And then I submitted an application for a course release, which I’m about 99 percent sure I will not receive, mainly because the only reason I was “allowed” to submit the request was because a colleague of mine was told by the provost to submit one, and my chair (kudos to my new chair!) wanted to be equitable and open up the opportunity to others who had expressed interest.  See, my dean has basically said to the chairs (“basically” meaning that all of this has happened not as a policy matter that is in writing but rather as an ad hoc thing he has “told” them and they’ve gone along with since 2010) that course releases for anything other than administrative purposes won’t be considered.  Because, you know, he can’t be bothered to read and to reject applications for release time for other things, I guess.  On the one hand, this is about the budget, and I get it.  On the other hand, how are you going to fight for more money in the budget if you have no clue what faculty are doing and you have no evidence that more resources are needed?  (Note: course releases are available for research in other colleges at my institution).  My dean is “stepping up” to faculty after this academic year (don’t you love that euphemism?).  I’ll let you infer how I feel about that.

So basically I invested about 20 hours of time in composing applications for institutional support for my research, support that would ultimately benefit my institution in a host of ways – student success, getting a woman in my department fully promoted, institutional reputation – and I might end up with nothing for those efforts.  But hey, you can’t get support if you don’t ask for it.  And you can’t bitch legitimately if you don’t get denied the support that you need.

All this work isn’t for nothing, even if none of it works out.  It’s prepared me for external grant applications for next year, and it’s got me started thinking in a systematic way about my THIRD book project (even though I’m not done with the second one).  This is all good.  And it’s also good to do these things because it makes me recognize the quality of my ideas and the high esteem in which my work is regarded outside of my institution, mainly because such applications require you to self-promote.

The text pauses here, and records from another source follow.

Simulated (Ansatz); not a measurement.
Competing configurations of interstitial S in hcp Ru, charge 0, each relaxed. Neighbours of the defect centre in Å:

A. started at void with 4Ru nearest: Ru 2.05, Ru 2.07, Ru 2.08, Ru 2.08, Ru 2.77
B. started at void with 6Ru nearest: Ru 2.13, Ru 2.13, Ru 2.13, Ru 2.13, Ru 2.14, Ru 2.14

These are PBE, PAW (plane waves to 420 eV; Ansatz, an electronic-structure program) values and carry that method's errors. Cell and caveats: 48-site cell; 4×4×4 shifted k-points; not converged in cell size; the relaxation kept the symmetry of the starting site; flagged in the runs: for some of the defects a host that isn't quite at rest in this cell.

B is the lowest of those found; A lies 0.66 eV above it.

That said?  I am exceptionally pleased that I don’t need to write anything for a while that waxes poetic about how important I am.  I hate this fucking genre, though apparently I’ve gotten a hell of a lot better at doing it in the 10 years I’ve been on the tenure-track.  And I’m feeling satisfied, because even if I don’t get diddly from all of this effort, at least I know that I’ve communicated what I am doing and the value of what I am doing without apology.  I’d rather dare them to say no than anticipate rejection and fail to try.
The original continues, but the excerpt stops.